Wanted some real world feedback from the fine readers out there regarding hot water tanks. My 40 gallon gas fired unit is just starting to leak and needs replaced. I need some feedback on tankless water heaters as I've heard they don't keep up as well with demand as storage types. Everyone and their brother tries to sell you on them but I'm kind of old school. I also have 3 kids,2 of them teenagers, so between the shower, dishwasher and washing machine the tank gets a good workout. Thoughts, opinions, experiences?

I went with another tank. (post #206958, reply #1 of 5)

I did a fair amount of research. Consumer Reports points out that the break even point for a tankless could be 10 years out, owing to the higher install costs, etc. They also point out that the longer the warranty, the more likely the unit is to last longer. (duh). The greater the BTU capacity, the faster the tank will reheat, an often overlooked consideration.

Good luck.

Generally a tankless is a (post #206958, reply #2 of 5)

Generally a tankless is a losing bet.  There are two cases where it might make sense:

  1. Where space is limited and a standard heater would simply be too large.
  2. In a situation where hot water will be used intermittently, as in a vacation cabin.

Otherwise, just pick the best gas tank you can find/afford.  Pay attention to efficiency.  You may want to consider a "condensing" unit with a blower fan, vs a standard draft unit, but understand that the blower is something else that can fail.

If currently you tend to run out of hot water a bit too frequently, consider either getting a unit with a higher BTU rating or one with a larger tank (or both).  (But also keep in mind that running out of hot water convinces teenagers to get out of the shower.)


Of all the preposterous assumptions of humanity over humanity, nothing exceeds most of the criticisms made on the habits of the poor by the well-housed, well-warmed, and well-fed.  --Herman Melville

Thanks Dan, more space is (post #206958, reply #4 of 5)

Thanks Dan, more space is always nice but not an issue. The existing standard draft unit lasted over 20 years. I've heard the tankless save some money but have also heard there is a slight delay and if more than one fixture is calling for hot it could be a problem. Have you heard anything about using 2 units or using a small(10 gallon) tank in conjunction with the tankless?

It's a myth that tankless (post #206958, reply #5 of 5)

It's a myth that tankless saves money in the general case.  It's only in relatively oddball cases (mostly cases of intermittent use) that it makes sense economically.  A good, well-insulated tank unit is quite efficient for standard residential conditions.

A small tank (usually electric) is fairly often used for "remote" bathrooms and the like where it would otherwise take a long time for hot water to arrive.  Though electric units cost more per BTU to operate, they can be insulated up the wazoo, so the "standing losses" are about zero.  And if fed "hot" water from the main heater the electric use can be minimized.

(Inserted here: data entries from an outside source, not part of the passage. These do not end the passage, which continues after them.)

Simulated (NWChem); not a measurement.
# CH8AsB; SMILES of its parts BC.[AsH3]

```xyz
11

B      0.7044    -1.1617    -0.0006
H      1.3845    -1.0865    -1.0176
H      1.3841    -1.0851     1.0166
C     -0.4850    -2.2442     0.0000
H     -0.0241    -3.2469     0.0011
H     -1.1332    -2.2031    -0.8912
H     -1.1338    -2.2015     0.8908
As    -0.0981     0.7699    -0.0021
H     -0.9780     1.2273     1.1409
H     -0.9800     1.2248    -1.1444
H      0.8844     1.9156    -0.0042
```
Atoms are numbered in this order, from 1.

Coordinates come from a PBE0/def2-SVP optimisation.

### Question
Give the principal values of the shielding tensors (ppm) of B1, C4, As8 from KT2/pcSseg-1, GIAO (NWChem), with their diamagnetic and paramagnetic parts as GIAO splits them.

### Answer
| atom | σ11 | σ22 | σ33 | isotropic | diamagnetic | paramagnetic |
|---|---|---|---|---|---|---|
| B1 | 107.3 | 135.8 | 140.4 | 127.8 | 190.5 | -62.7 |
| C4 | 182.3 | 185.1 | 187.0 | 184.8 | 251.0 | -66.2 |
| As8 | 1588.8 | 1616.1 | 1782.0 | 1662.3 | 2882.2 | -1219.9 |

Of all the preposterous assumptions of humanity over humanity, nothing exceeds most of the criticisms made on the habits of the poor by the well-housed, well-warmed, and well-fed.  --Herman Melville

I'm a fan of gas fired power (post #206958, reply #3 of 5)

I'm a fan of gas fired power vent units. The best quality you can buy.  (So you don't have to go through this again for as long as possible)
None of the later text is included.